Salary and experience savings

Have you ever wondered whether it is better to have a good salary or quality of life? If you have, you have met one of the most famous management myths. This is because one activity does not exclude the other, in fact perhaps the balance between social and professional life is one of the greatest factors for career success, and maybe you have already read about it, but I bet you have never read an economic explanation about the importance of this balance.


Our form of management has evolved over the years.

We needed to guarantee the supply, and to guarantee the supply we started to control the time we spent producing and the time we spent selling.

We evolved to a manufacturing service, the knowledge for the production of a good was already more widespread, there was already some specialization, the industry focused basically on the creation of goods, and the main management premise was, therefore, to control costs.

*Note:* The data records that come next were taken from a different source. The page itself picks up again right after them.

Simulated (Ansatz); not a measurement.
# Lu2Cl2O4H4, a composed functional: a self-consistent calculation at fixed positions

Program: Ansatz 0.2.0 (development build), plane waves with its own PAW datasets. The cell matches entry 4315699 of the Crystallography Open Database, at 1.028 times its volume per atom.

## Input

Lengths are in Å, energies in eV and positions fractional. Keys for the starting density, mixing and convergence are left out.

We then moved to an economy focused on machinufacturing, basically the specialization of human service in specific classes of work, where each one was responsible for a small part of the whole, here we cared about the service provided, and our focus was on ensuring the quality of that service. Fordism is a great example of this.


Although we have already gone through these production systems, the roots of this management still linger in many organizations, varying according to the maturity of the business. That is why some companies still want to control the time an employee spends on each task, others keep a payroll of junior employees seeking to reduce costs, and others seek to supervise each job that is generated in order to ensure quality.


This is not to say that we should not control time, cost, and quality; on the contrary, these are fundamental parameters in any project, but does directing people management to this end bring results?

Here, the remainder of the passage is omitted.